Wednesday 4 November 2009

Clean Energy Cashback will benefit early installers most

Most countries in the EU now use guaranteed price Feed-In Tariffs (FIT) to support renewable energy projects, with different prices being fixed for each type of technology.

The FITs have proved to be very effective at getting capacity installed rapidly at relatively low costs. For example, Germany has installed 25 Gigawatt (GW) of wind generation capacity so far under a FIT scheme , whereas the UK, with its competitive Renewable Obligation Certificate (ROC) trading scheme, has only achieved 4 GW, with some of that actually being supported by grants (for offshore projects). And this in a country with a far better wind regime than Germany.

With the UK committed to getting 15% of is total energy from renewables 2020, which means they would have to supply maybe 30% of its electricity, something had to be done. The UK governments remains wedded to the market-orientated ROC system, and it has made some changes to it – e.g. creating ‘technology bands’ with different numbers of ROCs for each type of technology. That may help to some extent – making it a bit more like a FIT. But the government eventually conceded that a fixed-price FIT system might be better for small-scale projects. There was some debate about how small ‘small’ should be, but a ceiling of 5MW was chosen- large enough to include some small community projects.

The governments proposals were for a fixed ‘Clean Energy Cashback’ payment from the electricity supplier for every kilowatt hour (kWh) generated (the “generation tariff”); i.e. for self-generated power you use, plus a guaranteed minimum payment additional to the generation tariff for every kWh exported to the wider electricity market (the “export tariff”). The export tariff will be market determined – it’s currently at £0.05/kWh, for electricity delivered to the grid. Proposed generation tariff levels were set at 36.5p/kWh for retrofitted PV solar systems up to 4kW; and 28p/kWh for systems up to 10kW, while wind projects would get 30p/kW for turbines below 1.5kW and progressively less for larger units, down to 4.5p/kWh for wind turbines between 500kW and 5MW. Hydro projects would get 4.5-17p/kWh depending on size. Anaerobic digestion and biomass were also eligible (getting up to 9p/kWh), so was AD fired combined heat and power (11p/kWh), but not landfill gas or sewage gas, which are deemed already commercially viable.

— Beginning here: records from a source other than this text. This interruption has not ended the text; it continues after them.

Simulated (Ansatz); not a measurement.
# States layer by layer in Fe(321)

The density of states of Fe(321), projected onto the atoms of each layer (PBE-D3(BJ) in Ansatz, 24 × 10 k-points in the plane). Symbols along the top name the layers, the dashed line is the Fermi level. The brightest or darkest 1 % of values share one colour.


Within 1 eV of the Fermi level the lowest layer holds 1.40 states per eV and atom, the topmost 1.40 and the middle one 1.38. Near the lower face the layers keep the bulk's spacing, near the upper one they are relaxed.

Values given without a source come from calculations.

As with the German FIT, UK FIT prices will be reduced, or ‘degressed’, in annual stages to reflect expected reductions as the technology develops and the market for it builds. But only for some of the technologies. The annual degression was set at 7% for all solar PV projects, 4% for wind turbines below 1.5kW, 3% for those in the 15-50KW range. The rest would have no price degression.